“My initial desire to make this work was my connection and fascination with the language. A language that has existed in my family for hundreds of years but that I do not speak”.
Maja Daniels’s work is somewhat hard to pigeonhole. It’s neither about the archive nor about documentary, yet it shares some sincere research into both traditions. Her book Elf Dalia (MACK) is a journey through her own native Sweden, but also the work of another photographer by the name of Tenn Lars Persson whom Daniel’s in effect has resurrected. She has combined her own work with his archival imagery and the result is a cryptic journey through Nordic rites, customs, but also the land from which they both find their roots. She covers regional language, but also regional customs and has joined the past with the present in terms of images to a very successful degree. Maja was kind enough to speak with me on many things including photography, but also ritual, customs, and isolation….
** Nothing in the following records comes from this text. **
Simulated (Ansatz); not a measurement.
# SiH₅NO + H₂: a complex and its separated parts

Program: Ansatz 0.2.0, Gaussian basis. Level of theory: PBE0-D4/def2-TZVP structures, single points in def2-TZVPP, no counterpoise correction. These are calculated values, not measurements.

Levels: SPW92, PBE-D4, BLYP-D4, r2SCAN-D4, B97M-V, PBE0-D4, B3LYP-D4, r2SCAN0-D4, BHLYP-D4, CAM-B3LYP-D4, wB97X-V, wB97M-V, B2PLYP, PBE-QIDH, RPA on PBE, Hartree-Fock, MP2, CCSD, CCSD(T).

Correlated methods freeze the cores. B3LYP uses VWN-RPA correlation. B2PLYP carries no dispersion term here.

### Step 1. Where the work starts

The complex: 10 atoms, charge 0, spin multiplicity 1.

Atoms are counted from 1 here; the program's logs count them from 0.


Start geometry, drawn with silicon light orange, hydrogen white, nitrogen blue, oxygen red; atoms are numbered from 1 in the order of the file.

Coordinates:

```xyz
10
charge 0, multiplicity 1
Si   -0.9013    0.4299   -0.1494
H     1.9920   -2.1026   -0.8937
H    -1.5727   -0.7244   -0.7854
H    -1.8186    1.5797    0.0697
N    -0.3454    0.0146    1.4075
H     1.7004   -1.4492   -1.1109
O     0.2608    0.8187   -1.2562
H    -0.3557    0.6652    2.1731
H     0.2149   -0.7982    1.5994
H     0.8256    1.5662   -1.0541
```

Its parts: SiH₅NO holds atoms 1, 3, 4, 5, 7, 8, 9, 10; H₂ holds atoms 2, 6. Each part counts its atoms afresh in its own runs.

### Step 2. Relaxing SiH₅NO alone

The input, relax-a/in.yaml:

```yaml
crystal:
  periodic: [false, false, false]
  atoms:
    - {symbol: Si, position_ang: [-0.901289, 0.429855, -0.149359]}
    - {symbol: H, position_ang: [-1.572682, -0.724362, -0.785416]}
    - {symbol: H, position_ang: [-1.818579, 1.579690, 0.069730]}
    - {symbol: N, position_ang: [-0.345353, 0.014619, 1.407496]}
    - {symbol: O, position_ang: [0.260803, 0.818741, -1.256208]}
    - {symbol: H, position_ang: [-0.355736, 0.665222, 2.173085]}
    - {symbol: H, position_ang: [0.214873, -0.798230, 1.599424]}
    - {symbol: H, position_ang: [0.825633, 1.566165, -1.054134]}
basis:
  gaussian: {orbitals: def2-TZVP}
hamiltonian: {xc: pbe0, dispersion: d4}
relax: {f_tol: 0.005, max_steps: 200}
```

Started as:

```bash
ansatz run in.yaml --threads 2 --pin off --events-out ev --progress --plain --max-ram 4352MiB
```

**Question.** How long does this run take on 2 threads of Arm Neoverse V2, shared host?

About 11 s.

BF: The first question that I wanted to present to you regards the use of the archive. For your book Elf Dalia, you were able to juxtapose your images that you have taken from the exact same area in which Tenn Lars Persson had made images nearly a century before. In effect, what you have gone is to re-engage the ghosts of the past found in his negatives with your own work, intertwining the images into a semi-historical document culminating in the book itself. What strikes me as interesting about the use of archive material and something that has a nearly supernatural disposition is the way in which two authors (in this case) are able to communicate through their images-indicating a nearly necromantic facility in which the voice of the dead is in exchange with the voice of the living. This supernatural phenomenalization of your work is perhaps slightly towards the ostentatious, but in effect, there do seem to be mechanisms as work suggesting a deeper conversation between yourself and Persson who according to your own research also had an interest in occult affairs. When making the work, did you start with his archive, or had you already been involved with the process of making images when you discovered the work? Further, if you had known of his work while processing Elf Dalia, were his images or the rhythm in which you were forming a new narrative present when you were assembling it? Did you have past experience in using such an archive? What conditions were to be met for you to use the work and where was it sourced?
MD: I started making work in Älvdalen in 2012 and discovered the archive of Tenn Lars that same year. A few images in the book were made prior to the discovery, but my whole six-year-long process of putting this work together has been very much centered on the communication between his work and mine. His images have influenced the way I make photographs and the sequencing of the work has been developed with this conversation or breathing or co-existence in mind.
My initial desire to make this work was my connection and fascination with the language. A language that has existed in my family for hundreds of years but that I do not speak. When thinking about how to express the idea of language visually, the mixing of the content and the form became increasingly important. The more I began to engage with the many aspects around language (dialogue, conversation, expression, statement, etc.) that this book is about, the more this connection between content and form grew. For starters, it had to be a book; an intimate reading in the shape of an expression that is the most personal to me; photography, but it wasn’t until Tenn Lars’ images came into the picture that it all started to really make sense to me. This is really a conversation of sorts. A mute one because I do not speak Elfdalian and visual expression is a fitting communication tool when it comes to preserving tension and mystery, but also, of course, because Tenn Lars and I did not have any conventional communication capacities at hand. My aim has been to create a performative space where, as you say, the ghosts of the past can co-exist with contemporary life. When I first saw Tenn Lars images I felt the connection straight away. There was a resistance in his work that I recognized in my own. I felt “at home” somehow and completely at ease with the gigantic and scary task (someone else pointed this out to me much later) of putting my contemporary work alongside the lifework of someone who had been dead for a century and whose images already had the “power” of age- Plus, they were generally exceptional.